United States District Court, W.D. Washington, Seattle

June 1, 2017

AT SEATTLE YVETTE BAILEY, Plaintiff,
v.
ALPHA TECHNOLOGIES INCORPORATED, et al., Defendants.

          ORDER GRANTING IN PART AND DENYING IN PART PLAINTIFF'S MOTION TO COMPEL

          JOHN C. COUGHENOUR UNITED STATES DISTRICT JUDGE.

         This matter comes before the Court on Plaintiff Yvette Bailey's motion to compel (Dkt. No. 35). Having thoroughly considered the parties' briefing and the relevant record, the Court finds oral argument unnecessary and hereby GRANTS in part and DENIES in part the motion for the reasons explained herein.

         I. BACKGROUND

         The underlying facts of this case have been discussed at length in a previous order. (See Dkt. No. 16 at 1-3.) Plaintiff's claims include wrongful termination, failure to pay overtime wages, willful withholding of wages, and defamation. (See Dkt. No. 30.)

         Relevant to this motion, the Court entered the parties' proposed Electronically Stored Information (ESI) Agreement. (Dkt. No. 22.) The ESI agreement includes acceptable formats for production. These acceptable formats include, but are not limited to, native format, multi-page Tagged Image File Format (TIFF), single-page TIFF, and searchable Portable Document Format (PDF). (Dkt. No. 22 at 5.) Plaintiff asked that all ESI requested be produced in its native format. (Dkt. No. 36 at ¶ 3; see, e.g., Dkt. No. 36-1 at 2.) Defendants responded to the discovery requests, but none of the documents, except for Excel spreadsheets and PowerPoint presentations, were in native format. (Dkt. No. 36 at ¶ 4.)

         On September 14, 2016, the parties conducted a discovery conference on the issue of ESI format production. (Id. at ¶ 5.) Defendants maintained their refusal to produce the remaining documents, mostly emails, in native format. (Id.) On October 14, 2016, the parties met again to discuss specific interrogatories and requests for production. (Id. at ¶ 6.) On November 2, 2016, Defendants restated their arguments and refusals to comply with some of Plaintiff's requests. (Dkt. No. 36-9.) On December 15, 2016, Defendants Alpha and Altair supplemented their responses. (Dkt. No. 36-10.) Over four months later, Plaintiff filed this motion to compel. (Dkt. No. 35.)

         II. DISCUSSION

         A. Legal Standard

         Pursuant to Federal Rule of Civil Procedure 26(b)(1), “[p]arties may obtain discovery regarding any nonprivileged matter that is relevant to any party's claim or defense and proportional to the needs of the case.” When addressing proportionality, the Court considers “the importance of the issues at stake in the action, the amount in controversy, the parties' relative access to relevant information, the parties' resources, the importance of the discovery in resolving the issues, and whether the burden or expense of the proposed discovery outweighs its likely benefit.” Id. This Court strongly disfavors discovery motions and prefers that the parties resolve discovery issues on their own. (See Dkt. No. 3.) However, if requested discovery is not answered, the requesting party may move for an order compelling such discovery after having met and conferred with the party failing to make the disclosure. Fed.R.Civ.P. 37(a)(1). The Court has broad discretion to decide whether to compel disclosure of discovery. Phillips ex rel. Estates of Byrd v. General Motors Corp., 307 F.3d 1206, 1211 (9th Cir. 2002).

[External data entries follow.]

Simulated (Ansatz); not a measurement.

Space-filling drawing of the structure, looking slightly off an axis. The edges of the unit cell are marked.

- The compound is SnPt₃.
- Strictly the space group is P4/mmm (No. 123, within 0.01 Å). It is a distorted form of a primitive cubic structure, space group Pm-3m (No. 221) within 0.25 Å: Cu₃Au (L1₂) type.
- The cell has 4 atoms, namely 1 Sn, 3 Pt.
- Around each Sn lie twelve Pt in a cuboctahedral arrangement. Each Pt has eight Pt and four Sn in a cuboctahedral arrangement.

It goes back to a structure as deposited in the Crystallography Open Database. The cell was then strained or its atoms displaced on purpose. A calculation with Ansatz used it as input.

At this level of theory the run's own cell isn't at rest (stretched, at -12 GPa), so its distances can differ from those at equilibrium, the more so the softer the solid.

         B. Native Format Production

         Plaintiff objects to Defendant's refusal to produce all of the documents requested in native format. (Dkt. No. 35 at 5, 10-12.) Native format production is one in which ESI is produced in its “native application, ” which allows the parties to see the document's metadata. (Dkt. No. 41 at ¶ 3.) For example, a document created using Microsoft Word would be produced as a Word document file. Comparatively, PDFs and TIFFs are an “imaged production” in which ESI is produced in a “static image format.” (Id.) Essentially, PDFs and TIFFs are screenshots of the ESI whose content cannot be edited and metadata is not visible.

         Here, Defendants have produced certain ESI files in native format, and others in imaged formats-“searchable PDF and TIFF, with accompanying load files containing extracted text and all metadata required by the ESI order.” (Id. at ¶ 4.) Plaintiff argues that she is entitled to ESI in native format because it would provide important and relevant metadata information, including the ability to accurately track communications exchanged in this case between the United States, Bahamas, and China. (Dkt. No. 35 at 11-12.)

         Defendants' arguments that the production complies with the ESI order and that the mixed format production conforms to “best practices” in ESI discovery, (Dkt. No. 38 at 11-13), are unavailing. Native format production also complies with the Federal Rules of Civil Procedure and this case's ESI order. Moreover, the Court finds that metadata and native format production are relevant and proportional to the needs of discovery. It is untenable to assert in this technology-driven age of litigation that images of electronic documents provided in TIFF and PDF form offer all of the relevant information possible. The metadata that is not visible in TIFF and PDF productions, but is visible in native format production, is relevant information. Therefore, the Court GRANTS Plaintiff's motion on this issue.

         C. Alpha and Altair's ...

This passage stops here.